Customer Experience News & Trends

Why you need an online community – and how to make it great

Here’s why you want to let some customers love you and then leave you (sort of).

Many customers want to get to your community of customers.

If they can bypass you, they would in many cases: More than 90% of customers expect a company to offer some kind of online self-service feature, and they’ll use it, a Parature study found.

Share passion, experience

While your advice is valuable, customers want to know they aren’t alone in the issues they face. Many prefer interacting with fellow customers over service professionals for a variety of reasons: similar backgrounds and experiences, shared passion for a product or company, potential partnering in business, common needs, etc.

Since 2012, customers using communities linked to the products they use or industries they follow has jumped from 31% to 56%, according to the study.

Here’s why communities are growing in importance and how you can create yours or make it better, according to Parature experts:

1. It builds trust

Communities allow you to give customers two things they value most — a technical expert (you) and someone like them (fellow customers). The Edelman Trust Barometer study showed that 67% of customers trust technical experts and 63% trust “a person like me.”

Key: Your community needs to be monitored like you would any social media platform. Post when your experts are available — and monitor activity so someone is available for immediate answers at your highest demand hours. Even if customers are on 24/7, you don’t have to be, as long as they know what to expect.

2. It builds availability

Communities make 24/7 customer support possible — or enhance what’s available. You might not be there at 2:30 a.m., but fellow customers may be online and able to help each other.

Of course, peer help isn’t the same as expert help. You can’t make your community a substitute for solid online tools. If customers need expert help after hours, give the best possible assistance with up-to-date FAQ pages, YouTube videos and online portal information that they can access around the clock.

3. It builds your knowledge base

Questions posed and answered correctly on a community page give you some timely and easy-to-obtain content with which to update your self-service knowledge base. You might see trends on issues that deserve an alert in social media or high priority on your self-service options.
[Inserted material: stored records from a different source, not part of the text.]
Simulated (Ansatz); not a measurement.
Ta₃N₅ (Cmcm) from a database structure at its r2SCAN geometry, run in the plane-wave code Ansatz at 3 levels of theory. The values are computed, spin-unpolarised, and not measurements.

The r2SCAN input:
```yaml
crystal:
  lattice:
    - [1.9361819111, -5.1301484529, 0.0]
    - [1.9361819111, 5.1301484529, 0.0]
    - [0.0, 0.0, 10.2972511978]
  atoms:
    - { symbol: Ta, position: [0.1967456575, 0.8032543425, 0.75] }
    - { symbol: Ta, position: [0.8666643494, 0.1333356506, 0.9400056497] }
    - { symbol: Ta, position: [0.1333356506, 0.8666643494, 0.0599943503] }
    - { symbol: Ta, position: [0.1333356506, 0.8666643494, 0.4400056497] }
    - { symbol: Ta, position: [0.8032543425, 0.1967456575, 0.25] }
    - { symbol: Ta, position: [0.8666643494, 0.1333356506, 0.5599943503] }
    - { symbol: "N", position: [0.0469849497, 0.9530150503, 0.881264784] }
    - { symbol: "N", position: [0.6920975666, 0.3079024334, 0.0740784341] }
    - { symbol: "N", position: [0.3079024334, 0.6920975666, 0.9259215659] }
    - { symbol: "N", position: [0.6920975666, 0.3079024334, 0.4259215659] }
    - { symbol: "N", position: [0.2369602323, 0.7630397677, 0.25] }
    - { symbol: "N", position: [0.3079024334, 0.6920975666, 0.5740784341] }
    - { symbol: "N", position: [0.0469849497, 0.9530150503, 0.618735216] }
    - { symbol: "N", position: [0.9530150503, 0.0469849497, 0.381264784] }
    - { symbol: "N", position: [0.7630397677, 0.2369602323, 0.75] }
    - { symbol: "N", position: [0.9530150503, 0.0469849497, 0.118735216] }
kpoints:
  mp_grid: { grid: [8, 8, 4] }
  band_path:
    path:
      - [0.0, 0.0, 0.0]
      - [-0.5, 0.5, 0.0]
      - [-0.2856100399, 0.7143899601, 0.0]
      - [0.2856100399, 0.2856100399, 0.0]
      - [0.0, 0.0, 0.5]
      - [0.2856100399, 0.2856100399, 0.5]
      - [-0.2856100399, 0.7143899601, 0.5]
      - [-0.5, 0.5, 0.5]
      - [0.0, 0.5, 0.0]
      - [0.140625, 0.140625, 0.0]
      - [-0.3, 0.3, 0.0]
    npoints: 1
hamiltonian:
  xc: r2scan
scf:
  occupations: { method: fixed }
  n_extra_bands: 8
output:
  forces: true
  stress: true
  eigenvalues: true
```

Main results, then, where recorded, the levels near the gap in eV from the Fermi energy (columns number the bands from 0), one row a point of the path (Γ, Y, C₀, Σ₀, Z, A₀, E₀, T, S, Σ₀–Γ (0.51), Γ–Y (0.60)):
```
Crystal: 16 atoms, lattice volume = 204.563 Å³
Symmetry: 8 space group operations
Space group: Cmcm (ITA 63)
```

You’ll also see language that customers use naturally that you’ll want to incorporate into your communications with them — to give you a more peer-to-peer feel.

One caveat: Monitor to make sure customers are answering each other correctly. You don’t want to tell customers, “You’re wrong” in the public forum, but you do need to correct any false information in a polite way, then get the accurate information posted in the community and your other online resources.

4. It builds awareness of issues

People who are active in a community will raise issues before anyone else. What they see and say can alert you to emerging problems and issues on the rise.

The key is to moderate the customer community to catch trending topics and conversations. An issue won’t pour in at the same time. It’ll trickle over time. Keep an open eye for similar problems that go unresolved.

When you spot a trend, be proactive. Let customers know you’re aware of a potential issue and what you’re doing to resolve it.

5. It builds ideas

Customers who are active in your community are often the best resource for candid feedback. They’re likely your most loyal customers. They love you, and they’re willing to tell you what they don’t like.

You can propose ideas on products and services to them and get lively feedback. It can reveal needs that aren’t being met and how you can fulfill them.